STAT Communications Ag Market News

Bunge Profits Jump in Q2

NEW YORK - Jul 31/14 - SNS -- Bunge Limited reported net income of U.S. $272 million on sales of $16,793 million for the second quarter ending June 30, compared to net income of $110 million sales of $15,491 million during the same three month period last year.

This lifted net income for the first half of the current fiscal year to $245 million on sales of $30,254 million, compared a net of $280 million on sales of $30,276 million during the same six-month period last year.

Bunge said a strong global oilseed processing environment in most regions of the world was the primary driver of higher results in its agribusiness division during the quarter. In the Southern Hemisphere, record soybean crops, strong export demand and good farmer selling led to solid processing margins. Oilseed processing results were also higher in the Northern Hemisphere led by strong softseed margins in Canada and soybean margins in Europe. U.S. soybean processing results were comparable to last year. Results in China were down.

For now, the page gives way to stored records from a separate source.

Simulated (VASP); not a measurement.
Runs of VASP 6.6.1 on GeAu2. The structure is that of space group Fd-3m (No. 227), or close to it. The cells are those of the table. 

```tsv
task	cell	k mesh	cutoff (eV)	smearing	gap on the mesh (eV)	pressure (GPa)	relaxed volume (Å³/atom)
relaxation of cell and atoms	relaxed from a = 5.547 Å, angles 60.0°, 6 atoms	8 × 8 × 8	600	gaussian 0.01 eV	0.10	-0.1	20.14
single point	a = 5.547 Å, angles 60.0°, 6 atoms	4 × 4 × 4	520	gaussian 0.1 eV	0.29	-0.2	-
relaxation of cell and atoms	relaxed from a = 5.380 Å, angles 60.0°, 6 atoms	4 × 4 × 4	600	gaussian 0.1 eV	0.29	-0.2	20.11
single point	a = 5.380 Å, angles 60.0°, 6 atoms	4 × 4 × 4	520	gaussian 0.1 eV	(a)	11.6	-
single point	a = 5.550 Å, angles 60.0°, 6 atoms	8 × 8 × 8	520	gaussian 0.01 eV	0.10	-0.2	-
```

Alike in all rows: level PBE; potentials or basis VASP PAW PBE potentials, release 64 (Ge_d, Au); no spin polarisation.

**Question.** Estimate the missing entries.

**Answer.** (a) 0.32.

Grain origination results were within expectations, but lower than last year primarily due to Brazilian farmers postponing commercialization of the safrinha corn crop as a result of the drop in market prices. Risk management results were comparable to last year and in line with expectations.

In its edible oil products division, Bunge said strong results in the quarter were driven by improved performances in Brazil and in Europe with both regions expanding margins and tightly managing costs and working capital. While margins expanded in North America, one-time costs in logistics due to backlogs and some short-term cost increases in maintenance led to lower results in this region. Results in Argentina were flat with last year; results in Asia were slightly lower.

Record results in the milling products division were driven by strong performances in our wheat milling operations in Brazil and Mexico. In Brazil, results benefitted from an increased focus on margins and driving greater efficiencies in our plants and supply chain network. Milling results in Mexico reflected our new wheat milling acquisition and synergies from its integration with our existing operation. Results in U.S. corn milling were lower than last year primarily due to lower margins. Results in rice milling were comparable to last year.